Obama has made almost perfect use of Web 2.0 to build his campaign - and generate income at a speed that has amazed most observers, and shocked all his rivals. I think people writing about PR on the web may use his campaign to show exactly when Web 2.0 came of age, and for many years quote it as a textbook example of building community support by
- Offering unique appeal to core supporters
- Encouraging them to build communities
- Using - or enabling others to use - every possible medium to spread the message
The Amazing Money Machine by Joshua Green in The Atlantic gives a detailed analysis of just how effectively all this has been done. Green "opted to undergo the full tech immersion while reporting this piece, and soon had Obama ring tones on my phone, new networks of online “friends,” text-message updates from the campaign, and regular e-mails
from its manager, all gently encouraging me to give money, volunteer time, bring in new friends, and generally reorient my life in ways that were made to seem hip and fun".
For me, there are two key points. First, Obama understood the influence of the web at the right time - and knew where to find the people who can wield it, and how to appeal to them. He is proposing the kind of legislation to appeal to Silicon Valley, and has made himself available. The result has been powerful affinity groups like entrepreneursforobama.com and social networking and campaign focus sites such as my.barackobama.com doing all the hard work, and doing it much more effectively than a central organization.
The second point is that he does not seem to be acting a part. Being new, young, and intelligent appeals to web users and entrepreneurs, be he also seems to be sympathetic to the ideals of the web - openness and resistance to manipulation. That has also meant letting the thing roll rather than trying to control it too much, which would probably have killed it.

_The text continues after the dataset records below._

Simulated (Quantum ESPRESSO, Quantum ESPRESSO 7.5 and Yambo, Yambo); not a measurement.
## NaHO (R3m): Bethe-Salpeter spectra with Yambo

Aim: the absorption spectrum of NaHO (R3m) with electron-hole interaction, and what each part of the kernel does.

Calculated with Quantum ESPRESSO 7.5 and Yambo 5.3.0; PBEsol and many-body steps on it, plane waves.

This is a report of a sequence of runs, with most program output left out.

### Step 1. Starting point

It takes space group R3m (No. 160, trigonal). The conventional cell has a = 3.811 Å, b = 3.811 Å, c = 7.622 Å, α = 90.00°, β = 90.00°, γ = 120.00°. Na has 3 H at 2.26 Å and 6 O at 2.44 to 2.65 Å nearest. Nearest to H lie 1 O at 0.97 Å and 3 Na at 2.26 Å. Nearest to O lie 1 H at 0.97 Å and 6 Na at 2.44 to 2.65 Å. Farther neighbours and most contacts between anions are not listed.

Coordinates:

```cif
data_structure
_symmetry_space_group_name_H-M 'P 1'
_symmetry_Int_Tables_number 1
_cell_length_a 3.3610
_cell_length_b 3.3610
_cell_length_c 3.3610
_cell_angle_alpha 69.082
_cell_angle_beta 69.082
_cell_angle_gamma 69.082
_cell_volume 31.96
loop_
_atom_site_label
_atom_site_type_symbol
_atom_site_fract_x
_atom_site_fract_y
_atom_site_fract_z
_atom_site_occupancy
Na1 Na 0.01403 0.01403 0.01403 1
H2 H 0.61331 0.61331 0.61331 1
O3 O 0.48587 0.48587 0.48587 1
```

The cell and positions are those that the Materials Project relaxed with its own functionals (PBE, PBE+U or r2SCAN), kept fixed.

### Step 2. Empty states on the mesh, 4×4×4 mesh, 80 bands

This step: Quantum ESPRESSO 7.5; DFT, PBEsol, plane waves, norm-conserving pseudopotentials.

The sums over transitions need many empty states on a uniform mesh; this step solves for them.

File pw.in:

Like Apple, Obama "got it" at just the right time. Like Apple, Obama has had a lot of negative press on the web, but had built a strong enough core following and "cool factor" to achieve critical mass by then. I am sure people will try to paint Hillary as akin to Microsoft, (predictably, but very amusingly, including Fake Steve Jobs), and perhaps with some justification as someone who got it a bit too late - and not quite as well.